Creating pickup_location_dim dimension table

# preparing dimension table
pickup_location_dim = df[['PULocationID']].reset_index(drop=True)
pickup_location_dim['pickup_location_id'] = pickup_location_dim.index
cols_select = ['pickup_location_id','location']

# Join `pickup_location_dim` with `location_dim`
pickup_location_dim = pickup_location_dim.merge(location_dim, left_on='PULocationID', right_on='location_id')[cols_select]

# giving proper ordering to columns for readability purpose
cols_seq = ['pickup_location_id','location']
pickup_location_dim = pickup_location_dim[cols_seq] 

#rename `location` to `pickup_location` for good readability 
pickup_location_dim = pickup_location_dim.rename(columns={'location':'pickup_location'})

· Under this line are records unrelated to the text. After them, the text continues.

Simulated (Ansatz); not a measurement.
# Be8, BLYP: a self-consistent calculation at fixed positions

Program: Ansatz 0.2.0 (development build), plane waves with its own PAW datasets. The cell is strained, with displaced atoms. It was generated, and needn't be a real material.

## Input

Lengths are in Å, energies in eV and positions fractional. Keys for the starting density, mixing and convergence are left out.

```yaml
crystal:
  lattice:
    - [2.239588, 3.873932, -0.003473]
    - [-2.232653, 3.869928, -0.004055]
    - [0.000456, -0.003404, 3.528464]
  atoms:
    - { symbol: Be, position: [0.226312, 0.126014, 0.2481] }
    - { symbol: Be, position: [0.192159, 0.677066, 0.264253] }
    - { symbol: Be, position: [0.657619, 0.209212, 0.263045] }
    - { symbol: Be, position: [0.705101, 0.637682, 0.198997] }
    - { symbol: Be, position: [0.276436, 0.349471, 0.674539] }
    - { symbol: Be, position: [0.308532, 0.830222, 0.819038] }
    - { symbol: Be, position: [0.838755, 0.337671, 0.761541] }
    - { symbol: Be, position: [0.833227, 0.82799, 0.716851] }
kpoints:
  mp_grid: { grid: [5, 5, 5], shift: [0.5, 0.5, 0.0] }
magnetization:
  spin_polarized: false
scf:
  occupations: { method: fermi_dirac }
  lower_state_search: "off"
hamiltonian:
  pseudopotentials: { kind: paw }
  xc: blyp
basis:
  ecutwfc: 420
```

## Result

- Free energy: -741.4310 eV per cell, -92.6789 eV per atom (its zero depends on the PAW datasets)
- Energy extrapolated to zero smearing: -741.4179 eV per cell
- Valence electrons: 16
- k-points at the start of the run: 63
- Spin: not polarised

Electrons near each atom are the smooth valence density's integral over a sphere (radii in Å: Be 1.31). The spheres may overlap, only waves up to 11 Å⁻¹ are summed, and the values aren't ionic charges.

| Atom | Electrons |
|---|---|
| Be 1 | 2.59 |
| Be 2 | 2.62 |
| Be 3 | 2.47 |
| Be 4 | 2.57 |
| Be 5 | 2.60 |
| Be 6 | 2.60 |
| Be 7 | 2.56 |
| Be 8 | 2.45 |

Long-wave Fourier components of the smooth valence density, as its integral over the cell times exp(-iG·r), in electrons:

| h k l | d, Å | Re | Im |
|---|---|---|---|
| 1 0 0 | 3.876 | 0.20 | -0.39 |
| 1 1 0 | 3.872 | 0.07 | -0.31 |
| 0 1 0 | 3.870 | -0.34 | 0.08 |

display(pickup_location_dim)

Creating dropoff_location_dim dimension table

# preparing dimension table
dropoff_location_dim = df[['DOLocationID']].reset_index(drop=True)
dropoff_location_dim['dropoff_location_id'] = dropoff_location_dim.index
cols_select = ['dropoff_location_id','location']

# Join `dropoff_location_dim` with `location_dim`
dropoff_location_dim = dropoff_location_dim.merge(location_dim, left_on='DOLocationID', right_on='location_id')[cols_select]

# giving proper ordering to columns for readability purpose
cols_seq = ['dropoff_location_id','location']
dropoff_location_dim = dropoff_location_dim[cols_seq] 

#rename `location` to `pickup_location` for good readability 
dropoff_location_dim = dropoff_location_dim.rename(columns={'location':'dropff_location'})


display(dropoff_location_dim)

Creating payment_type_dim dimension table

if we look in the data dictionary the information about payment_type is provided e.g 1 = ‘Credit Card’ etc. This would be helpful for analysts when making complex join on data for analytical purposes

payment_type_name = {
    1:"Credit card",
    2:"Cash",
    3:"No charge",
    4:"Dispute",
    5:"Unknown",
    6:"Voided trip"
}
payment_type_dim = df[['payment_type']].drop_duplicates().reset_index(drop=True)
payment_type_dim['payment_type_id'] = payment_type_dim.index
payment_type_dim['payment_type_name'] = payment_type_dim['payment_type'].map(payment_type_name)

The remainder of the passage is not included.